Unless you've been in a cave for the past few days, you've probably seen the story about the a dog bite study that was done in part by a University of Pennsylvania researcher that named the Dachshund as the biggest biter among dogs. The Chihuahua and Jack Russel Terrier finished #2 and #3 respectively. This story has been covered virtually everywhere, in newspapers and in blogs. Even the Kansas City media jumped on this.
No one really published the actual data behind the study, although I did finally find a copy of it here.It appears from the chart that the study covered just over 3500 dogs and tested them for aggression vs humans, their owners and other dogs. According to the numbers, over 50% of Dachshunds showed some type of aggression (I do not know if the numbers are mutually exclusive, so I've assumed they are for these purposes).
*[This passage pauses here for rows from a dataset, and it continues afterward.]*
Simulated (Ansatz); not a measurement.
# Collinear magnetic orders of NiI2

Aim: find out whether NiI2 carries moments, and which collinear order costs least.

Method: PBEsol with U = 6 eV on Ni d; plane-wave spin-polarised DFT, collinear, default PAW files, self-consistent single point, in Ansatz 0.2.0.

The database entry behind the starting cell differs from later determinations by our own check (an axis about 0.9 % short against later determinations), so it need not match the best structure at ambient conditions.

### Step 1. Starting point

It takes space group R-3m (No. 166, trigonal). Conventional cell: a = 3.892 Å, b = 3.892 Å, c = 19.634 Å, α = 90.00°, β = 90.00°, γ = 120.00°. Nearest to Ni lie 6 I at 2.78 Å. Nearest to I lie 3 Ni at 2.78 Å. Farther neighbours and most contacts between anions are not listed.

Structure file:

There are several different ways we could interpret the data. We could take the "mad mothers" route and push to ban these dangerous dogs, known for their eating of toes and genetalia. It sure sounds ridiculous when I say that in the context of Weiner dogs and Chihuahuas, but let's face it, if we'd seen Rottweilers or pit bulls top the list, these news stories would certainly have had a different twist.
Or, we could simply ignore the numbers, citing things like small sample sizes, the reality that no body seems to have a clue about their methodology, etc and decide that this isn't really accurate and get nothing from it. That seems like a mistake too. So what should be the takeaway?
In total, nearly 20% of the dogs showed some form of aggression. 4.4% showed aggression toward strangers. 1.9% toward their owners, and 13.5% toward other dogs.
For starters, aggression is not breed specific. Look at the list. Every single breed (all 31) that was covered in the story showed the capability of having aggression. Every single one had at least one bite directed toward its owner or a stranger. Every single breed showed at least some signs of dog aggression.
Dogs are generally friendly to strangers, with 95.6% of dogs being kind to strangers. No single breed had the majority of its dogs that showed aggression toward strangers. The highest were Dachsunds at 20.6%, Chihuahuas at 16.1%, and Australian Cattle Dogs at 9.6%.
No dog breeds were likely to bite their owners. Beagles topped this list at 7.9%.
Dog vs dog aggression is really quite rare also, with 86.5% of the dogs studied showed no signs of dog vs dog aggression. While a good many people perceive 'pit bulls' to be "naturally dog aggressive", over 2/3 of the pit bulls covered in this story did not show any type of dog vs dog aggression. Their numbers comparatively high, but their 30.3% number trailed Jack Russell Terriers at 30.8% as the two most "dog aggressive" breeds. However, many other breeds had over 29% of their dogs have some type of incident, including: Dachsunds (25%), English Springer Spaniel (24.6%), Australian Cattle Dog (24.3%), Chihuahua (21.4%), German Shepherd (20.9%), Wheaton Terrier (20.4%), Boxer (20%) Border Collie (17.8%).
So what do I take away from it? I guess the same thing that I've always thought.
1) In spite of what media reports would have you believe, most dogs are not by nature aggressive. In fact the VAST majority of dogs are not aggressive at all. And the vast majority of ALL breeds are not aggressive.
2) That said, all dogs can be aggressive if certain instances present themselves, either through heredity, lack of socialization, environment, or other learned instances.
3) Dog vs dog aggression is far from a "unique" pit bull characteristic and can carry across all breeds of dogs.
4) If we're ever going to get at the very root of aggressive dogs in this country, we're going to HAVE to quit pretending this is a breed-specific problem, and educate and demand that all dog owners take responsibility for the training and behavior of their dogs. When we start doing that, we will start making progress. Until then, people will continue to believe "their breed" isn't a potential problem and the problem will not be solved.